14 million Americans were involved in accidents with senior drivers this past year

Older drivers say giving up the keys is a family decision

Published: July 09, 2015 12:01 AM

Over the past year, 14 million Americans aged 18 to 64 were estimated to be involved in accidents caused by drivers aged 65 and over, according to a new Caring.com report. Among those accident victims, 18- to 29-year-olds were the most likely to be involved in a crash with an elderly driver.

Even though older drivers are involved in a large number of crashes, they have one of the lowest fatality rates, according to data from the National Highway Traffic Safety Administration (PDF). Seniors often self-regulate, choosing to drive during daylight hours and avoiding busy areas.

Despite those figures, it's the seniors themselves who think they pose a serious danger. While the survey reveals that most Americans under 65 are far more concerned with drivers who are drunk, teenaged, or distracted than those who are senior, respondents 65 or over feel that they are more of a threat behind the wheel than drivers who are intoxicated.

Most people under 65 are unwilling to talk to their parents about when it's time to stop driving; in fact, 40 percent said they'd rather discuss funeral arrangements with their parents. So who should start the discussion? Among respondents to the random, nationwide phone survey, 29 percent said they think a doctor is the best person to determine when it's time to stop driving, while 25 percent said it was a family decision and 23 percent thought the government or local department of motor vehicles should make the determination. Only 16 percent thought the seniors should decide for themselves. (Learn more about when it is time for seniors to retire their keys.)
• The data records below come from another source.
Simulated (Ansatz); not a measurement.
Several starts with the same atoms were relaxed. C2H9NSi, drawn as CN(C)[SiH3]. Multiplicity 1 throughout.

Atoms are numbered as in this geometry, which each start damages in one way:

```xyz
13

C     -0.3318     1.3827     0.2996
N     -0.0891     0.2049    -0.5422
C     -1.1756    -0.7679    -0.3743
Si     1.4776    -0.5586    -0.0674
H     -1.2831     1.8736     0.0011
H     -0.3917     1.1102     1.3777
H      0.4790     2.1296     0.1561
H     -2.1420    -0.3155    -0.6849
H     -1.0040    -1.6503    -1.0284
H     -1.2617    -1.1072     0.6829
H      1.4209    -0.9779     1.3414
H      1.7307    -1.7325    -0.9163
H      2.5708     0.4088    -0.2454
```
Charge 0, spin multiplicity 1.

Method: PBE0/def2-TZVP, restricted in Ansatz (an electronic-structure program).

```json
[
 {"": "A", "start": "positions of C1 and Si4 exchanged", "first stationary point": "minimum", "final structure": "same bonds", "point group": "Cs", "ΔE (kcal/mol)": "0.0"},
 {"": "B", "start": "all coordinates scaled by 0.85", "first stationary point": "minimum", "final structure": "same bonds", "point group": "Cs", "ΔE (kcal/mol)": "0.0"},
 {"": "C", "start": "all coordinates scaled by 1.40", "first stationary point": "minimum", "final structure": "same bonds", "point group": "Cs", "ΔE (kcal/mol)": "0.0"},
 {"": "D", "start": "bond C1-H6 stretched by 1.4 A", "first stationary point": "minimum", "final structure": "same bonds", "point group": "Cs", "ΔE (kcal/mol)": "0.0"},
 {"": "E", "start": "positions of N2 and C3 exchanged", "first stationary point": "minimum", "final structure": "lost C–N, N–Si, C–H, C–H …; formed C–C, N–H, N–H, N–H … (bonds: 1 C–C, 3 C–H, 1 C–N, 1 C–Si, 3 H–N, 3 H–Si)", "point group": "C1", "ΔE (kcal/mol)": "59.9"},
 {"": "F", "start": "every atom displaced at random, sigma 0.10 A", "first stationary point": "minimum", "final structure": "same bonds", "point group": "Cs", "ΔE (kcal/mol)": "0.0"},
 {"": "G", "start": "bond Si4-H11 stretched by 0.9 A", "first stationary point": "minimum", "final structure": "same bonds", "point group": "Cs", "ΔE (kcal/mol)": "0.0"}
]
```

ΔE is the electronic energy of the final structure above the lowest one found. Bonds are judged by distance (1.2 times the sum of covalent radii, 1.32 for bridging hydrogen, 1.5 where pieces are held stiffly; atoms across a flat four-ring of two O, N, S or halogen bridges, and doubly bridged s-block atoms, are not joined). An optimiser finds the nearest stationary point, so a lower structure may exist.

Those findings fly in the face of what seniors want. Almost a third of seniors said they would prefer their family to determine when they stop driving, while 26 percent think they should make the decision themselves. About one in five would leave it up to their doctor or caretaker, and just 10 percent say the decision should be made by the government.

"No one wants to be the one to take away Mom or Dad’s keys, but sometimes it can be crucial for their safety,” said Andy Cohen, CEO of Caring.com, a website that provides support and referrals to those caring for the elderly. “Plus, many seniors would actually prefer to hear it from a family member than from a police officer on the road. There are numerous online resources that people can use to make the conversation go as smoothly as possible.”